Hilton Head Island is well known for its sandy beaches, good food, and great weather, but it is also home to a wide variety of historical treasures! From Native American shell rings to Civil War ruins, read on why you should visit to see the best Hilton Head historical sites.
Top 5 Historic Sites in Hilton Head
Coastal Discovery Museum
A one-of-kind museum where you can learn the fascinating history of the South Carolina Lowcountry. You can explore historic buildings on site, a heritage garden, ancient oak trees, and more.
The Stoney-Baynard Plantation Ruins
Built by Revolutionary War hero Captain Jack Stoney in the early 1790s, the Stoney-Banyard house was an antebellum plantation house that played an important role during the Civil War. The estate was seized by Union troops in 1861 to be used as a local Union headquarters before eventually being burned during the Civil War.
The Plantation now serves as a place for spooky ghost tours and as a historical site due to the well preserved archaeological remains.
Mitchelville Freedom Park
In 1862, Mitchelville was the first self-governed town of freed slaves in America. Now home to walking trails, annual holiday lights, and other events, the historical Gullah community played an important part in the Reconstruction era of Hilton Head.

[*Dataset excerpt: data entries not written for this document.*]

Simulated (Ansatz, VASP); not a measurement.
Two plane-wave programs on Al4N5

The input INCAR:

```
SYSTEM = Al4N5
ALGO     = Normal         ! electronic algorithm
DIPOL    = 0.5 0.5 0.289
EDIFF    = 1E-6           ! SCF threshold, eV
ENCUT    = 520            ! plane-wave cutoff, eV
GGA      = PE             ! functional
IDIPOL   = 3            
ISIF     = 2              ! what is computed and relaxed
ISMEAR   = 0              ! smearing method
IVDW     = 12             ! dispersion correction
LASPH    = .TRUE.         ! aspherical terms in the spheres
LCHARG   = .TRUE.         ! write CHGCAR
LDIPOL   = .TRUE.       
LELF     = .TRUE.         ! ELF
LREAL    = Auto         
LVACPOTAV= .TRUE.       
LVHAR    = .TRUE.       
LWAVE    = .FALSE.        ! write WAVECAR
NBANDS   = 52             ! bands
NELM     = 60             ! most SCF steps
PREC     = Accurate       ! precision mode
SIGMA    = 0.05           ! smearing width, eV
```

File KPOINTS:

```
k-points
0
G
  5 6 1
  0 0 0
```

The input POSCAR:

"This experiment is to give you freedom, position, homes, your families, property, your own soil. It seems to me a better day is coming... a better day is dawning"
- Union General Ormsby Mitchel (1862)
Local Tip: For those who wish to dive even deeper into history, historic downtown Savannah, GA, is only one hour away from Hilton Head Island, making it ideal for a day trip.
Sea Pines Shell Rings
Found on the Sea Pines Forest Preserve, the Sea Pines Shell Rings are the oldest known human artifacts on Hilton Head Island. Dating back 3,000 to 5,000 years, the Shell Ring measures 150 feet across and is linked to similar constructs along the southeast Atlantic coast.
Fort Mitchell and Howell
During the Civil War, the Union army needed fortifications to establish Union holdings in the Southeast. The army built a string of semi-permanent earthwork forts to guard key areas and further the war effort. While they never saw action, they fulfilled their roles for the duration of the Civil War. Both Fort Mitchell and Howell are well-preserved examples of these Civil War-era fortifications that are must-stops for fans of the time period.